Why are you looking for a job in elderly care in Japan?
The Ministry of Health, Labor and Welfare (MHLW) has released an estimate that about 2.8 million nursing care workers will be needed in fiscal 2040, when the number of elderly people aged 65 and over will almost reach its peak. According to the research done by the Ministry, about 36% of the total population is expected to be aged 65 and over in 2040.
The estimate was calculated based on the projected use of long-term care insurance services compiled by each prefecture. The number of nursing care workers has been increasing every year, and as of fiscal 2007, there were approximately 2.11 million. Even if we take into account the pace of increase in recent years, there will be a shortage of 220,000 people in FY2013, when the baby boomers will turn 75 or older, and 650,000 people in FY2040.
With a declining birthrate and an aging society, the finances of long-term care insurance and the sustainability and stability of the system are of great concern. However, if there are no workers, the system will not be able to maintain its services even if it exists.
With an eye on the future increase in demand, we need to pay close attention to securing nursing care workers.
Under these circumstances, what motivates people working in the nursing care industry? The following survey results were revealed.
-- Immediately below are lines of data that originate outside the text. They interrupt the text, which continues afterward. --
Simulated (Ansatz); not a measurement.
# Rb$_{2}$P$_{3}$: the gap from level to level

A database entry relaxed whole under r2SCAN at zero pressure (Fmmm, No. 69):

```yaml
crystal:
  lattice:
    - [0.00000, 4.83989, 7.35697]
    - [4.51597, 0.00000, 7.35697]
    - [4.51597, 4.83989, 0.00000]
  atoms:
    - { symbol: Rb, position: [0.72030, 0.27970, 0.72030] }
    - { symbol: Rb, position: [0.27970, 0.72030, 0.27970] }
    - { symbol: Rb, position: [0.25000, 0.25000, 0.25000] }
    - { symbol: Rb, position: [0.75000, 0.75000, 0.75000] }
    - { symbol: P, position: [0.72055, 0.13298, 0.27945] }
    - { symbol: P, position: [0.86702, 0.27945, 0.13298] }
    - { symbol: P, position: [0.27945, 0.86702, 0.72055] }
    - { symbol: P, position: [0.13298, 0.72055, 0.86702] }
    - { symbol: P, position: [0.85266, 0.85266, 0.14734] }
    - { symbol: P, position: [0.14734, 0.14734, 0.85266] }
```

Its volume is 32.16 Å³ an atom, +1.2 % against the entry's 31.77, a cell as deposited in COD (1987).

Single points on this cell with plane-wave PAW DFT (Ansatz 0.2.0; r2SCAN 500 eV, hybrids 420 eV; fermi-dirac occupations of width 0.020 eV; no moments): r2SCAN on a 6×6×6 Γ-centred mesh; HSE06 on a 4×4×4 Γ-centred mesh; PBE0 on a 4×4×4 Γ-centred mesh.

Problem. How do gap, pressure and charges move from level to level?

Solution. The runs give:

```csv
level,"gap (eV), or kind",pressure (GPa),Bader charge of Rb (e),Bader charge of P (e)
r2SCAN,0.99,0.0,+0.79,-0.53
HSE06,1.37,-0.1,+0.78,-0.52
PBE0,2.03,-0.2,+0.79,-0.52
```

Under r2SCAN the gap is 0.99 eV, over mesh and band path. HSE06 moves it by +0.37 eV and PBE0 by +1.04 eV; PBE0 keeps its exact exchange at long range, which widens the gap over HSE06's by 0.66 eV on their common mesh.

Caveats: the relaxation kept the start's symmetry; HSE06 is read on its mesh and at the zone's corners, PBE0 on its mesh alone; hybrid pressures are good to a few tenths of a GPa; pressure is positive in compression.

- (2) To use my experience and skills for society
- (1) To build up my career
- (3) To earn a living
- (4) To broaden my horizons
- (9) No other job is available
- (5) Eager to have a job
- (8) Discontented with a previous job
- (10) Being told to work
- (7) To do various kinds of jobs
- (6) To avoid being idle
Source: INTELLIGENCE (Conducted among men of all ages)
* Figures in parentheses are women’s results.